Former Gov. Angus King would tell this story about the University of Maine: He was certain from early in his term that part of the reason for the university’s budget struggles was the light teaching loads professors carried there, requiring many more of them on the faculty. But after trying several times to get a simple reply to the question of how many classes, on average, professors taught each semester, he concluded that the university was even more determined that he not learn this secret. He left office after eight years still not knowing. Once, when he was reminded that this was a hard number for anyone to obtain, he said, “Yes, but I’m the governor!”
So he was, but he was a governor whose suspicions about the University of Maine made its administrators (and there are many administrators) nervous to the point of dissembling, and university-system officials learned to go around his office to the Legislature whenever they could. The former governor may have had the right hunch – the university system hid substantial tax-supported inefficiencies – but he wasn’t the guy to get at them.
Maine’s current governor, John Baldacci, UMaine alumnus, expert politician and friend of public education, has an entirely different approach, which gives him a chance to do thoroughly what is now being done partly: reorganize not just the university system but higher education in Maine in a way that few governors could. If he can be persuaded to take up this challenge, prepare for interesting times.
The late Howard Bowen, an economist and college president, observed 20 or so years ago that because a college’s bottom line is not profit but, in one form or another, educational excellence, prestige and influence, it has built-in, near-limitless incentives to spend. He called this a “revenue theory of cost.” But revenue is not unlimited, forcing universities to choose among worthy programs, or, more positively, forcing them to chase out waste and duplication to keep as many of those worthy programs as it (meaning also we) can afford.
The state is $113 million behind on its current budget and is asking state agencies to help close the budget gap. The University of Maine System was asked to cut $13 million this year, and the immediate unhelpful response from the system office was telling. “In times like this,” said one of its spokespersons, “higher education should be protected as an essential and valuable state resource and partner, and not treated as some kind of rainy day fund.” This sounds as if the university system views other state services – prescription drugs for the elderly, foster care? – as inessential in comparison to, say, its budget for lawn maintenance. (I have no intention of picking on lawn maintenance per se. I am an admirer of the state universities’ many lawns; they’re top notch.)

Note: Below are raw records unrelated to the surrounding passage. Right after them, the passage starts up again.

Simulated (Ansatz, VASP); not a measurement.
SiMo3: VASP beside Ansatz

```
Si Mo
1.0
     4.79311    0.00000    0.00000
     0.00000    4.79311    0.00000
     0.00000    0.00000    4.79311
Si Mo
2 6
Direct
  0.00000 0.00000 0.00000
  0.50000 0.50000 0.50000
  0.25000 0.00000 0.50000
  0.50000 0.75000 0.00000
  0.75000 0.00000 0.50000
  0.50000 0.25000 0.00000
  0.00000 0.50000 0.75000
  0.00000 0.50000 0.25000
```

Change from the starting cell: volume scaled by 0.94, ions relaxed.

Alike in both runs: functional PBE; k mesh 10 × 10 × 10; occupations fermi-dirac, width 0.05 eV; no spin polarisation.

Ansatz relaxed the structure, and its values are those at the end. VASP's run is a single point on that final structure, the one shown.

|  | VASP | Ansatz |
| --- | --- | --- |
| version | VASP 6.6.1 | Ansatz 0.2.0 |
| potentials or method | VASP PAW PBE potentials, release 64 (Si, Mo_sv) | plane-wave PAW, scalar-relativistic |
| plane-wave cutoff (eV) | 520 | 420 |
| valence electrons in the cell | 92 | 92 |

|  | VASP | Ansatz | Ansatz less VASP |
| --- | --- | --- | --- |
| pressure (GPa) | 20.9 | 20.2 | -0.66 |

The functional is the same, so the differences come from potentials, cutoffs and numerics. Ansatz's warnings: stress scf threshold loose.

The university system is cost heavy with staff and faculty, relatively light on programs, so with employee contracts and all it would have a hard time meeting the governor’s request. But the decisions it makes about how to spend its scarce dollars grow more important as the scarcity grows. More, there are so many new demands on the university system – particularly as a means of economic development – that it can count on this heightened scarcity far into the future. How will it protect its most important and promising functions if it puts up a blanket defense for all it does? It can’t.
A phenomenon that will push this along can be divided into two: rising competition for students, at least in the first half of a college career, from the new and more affordable Community College System (number of degree students up 38 percent in the last two years); and, second, a falling number of students available because of a declining birth rate. K-12 enrollment fell by 2,300 students this year; it is expected to fall by as much as 10 times that number over the next eight years. (Are we all spending so much time admiring university lawns that none remains for producing babies?)
A solution seemed at hand early this year when the Higher Education Joint Advisory Committee was announced: three college presidents each from the university and community college systems to slay waste, flay redundancy and play nice with each other by making credits easily transferable. Several good things have happened, but no proposal has yet made it from the committee to the offices of the chancellor or Community College System president. The systems’ good friend has noticed: At a university holiday party last week, says an unusually reliable fellow reveler, Gov. Baldacci told administrators that he has waited long enough for results. Move faster now, he reportedly told them.
The governor can talk like that because, first, he gets invited to these parties and, second, because he must – Maine is one of the few states without a formal board or agency to oversee its full range of higher education. But in this is his opportunity, certainly an opportunity beyond the immediate funding problem. He can charge that joint committee with doing much more – eliminate duplicative administration, propose incentives for savings, engage the faculty to link the two systems even more closely, substantially boost financial aid for low-income students (Chancellor Joseph Westphal has the right idea here), describe what a permanent higher-education oversight board should look like for Maine, tie the system tighter to the state’s economic plans. If higher ed’s potential costs are limitless so should be its eagerness for improvement.
Meanwhile, former Gov. King, knowing a good thing when he sees it, has joined the professorial class – Bowdoin College has invited him to teach a course called “Leaders and Leadership” this spring. For the record, he’ll be teaching one class.
Todd Benoit is the BDN editorial page editor.